Friday, January 21, 2011

The Day Before I Went Home

I must admit that I still have post-holiday hangover. So once in a while I will blog about my trip to attempt to document that which I was not able to process immediately.

For the Sunday mass on the Baptism of the Lord, I went to Our Lady of Dolours in Chatswood. It was right after Christmas Day, also known as Boxing Day in those parts. The streets were very quiet. On the way home, my father and I were the only people on the bus!

Many Asians go to mass here. There's even a Filipino mass once a month where Pinoy food is served afterwards. The parishioners do it potluck and they bring their individual specialties. I skipped this one as I didn't actually miss Pinoy food while I was away.

I returned to this Church the week after, during the Feast of the Epiphany. As if to close the book on my holiday, to prepare me for Ordinary Time.


I had mixed feelings that day. I was very, very grateful for how the six weeks had turned out. At the same time I was very sad as I was leaving and going back to the real world, my real life, and all my responsibilities. Most of all, I was going to miss my parents, my niece, my Ate, and my brother-in-law.


I talked to God, thanking Him profusely, asking Him to take care of my family. I also recognized how blessed I was, that it was time of spring again. And then I asked Him to show me what He wanted me to bring home - what attitudes, goals, hopes, and experiences should stand out. Of course everything I had seen and done would forever stay with me - it was, after all, a life-changing trip inside and out - but they were all mixed inside my head. I needed clarity as I started a new year and a new life.

I was very much aware of how the seasons had changed while I was in Oz. I arrived just before Advent started, and it was still springtime in Sydney. The neighborhood I lived in, Lane Cove, was covered in Jacaranda lilac. It was so beautiful. It was also, more importantly, the First Sunday of Advent. I finished Advent, attended Christmas, all the way to the Feast of the Three Kings.

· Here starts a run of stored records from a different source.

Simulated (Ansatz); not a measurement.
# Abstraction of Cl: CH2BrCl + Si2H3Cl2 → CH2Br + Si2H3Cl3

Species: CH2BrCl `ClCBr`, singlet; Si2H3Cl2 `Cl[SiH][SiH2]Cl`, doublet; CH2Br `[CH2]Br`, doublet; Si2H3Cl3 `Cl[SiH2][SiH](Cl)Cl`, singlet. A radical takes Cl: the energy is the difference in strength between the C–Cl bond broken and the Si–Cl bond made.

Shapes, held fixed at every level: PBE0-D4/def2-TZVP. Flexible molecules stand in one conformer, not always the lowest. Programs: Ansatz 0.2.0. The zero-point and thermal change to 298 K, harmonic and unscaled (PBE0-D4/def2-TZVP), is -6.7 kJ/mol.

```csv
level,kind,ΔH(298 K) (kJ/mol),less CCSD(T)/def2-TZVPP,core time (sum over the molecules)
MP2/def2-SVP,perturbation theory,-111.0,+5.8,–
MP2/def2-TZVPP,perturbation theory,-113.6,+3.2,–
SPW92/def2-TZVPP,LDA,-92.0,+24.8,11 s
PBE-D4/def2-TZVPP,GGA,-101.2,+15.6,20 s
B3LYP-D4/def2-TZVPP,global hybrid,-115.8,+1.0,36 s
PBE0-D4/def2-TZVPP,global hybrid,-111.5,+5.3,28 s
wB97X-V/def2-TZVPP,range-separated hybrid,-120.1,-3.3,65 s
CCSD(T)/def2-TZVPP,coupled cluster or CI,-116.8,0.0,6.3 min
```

My mother removed the Christmas decor the day that I left for home. My family back home and officemates were so sweet as to wait for me before removing their belens, Christmas trees, and other decorations. I was touched.

I got a warm welcome everywhere I went. I thus did not feel so sad. A bit disorientated, yes (I used to say "disoriented"), but not really out of place.

I am now living in two worlds, at home in both. Just like the movie Inception, however, I had to wake up from my beautiful dream and to start living again. I will be back to dream land soon, and perhaps one day my reality will involve just one world. Just one life. Someday.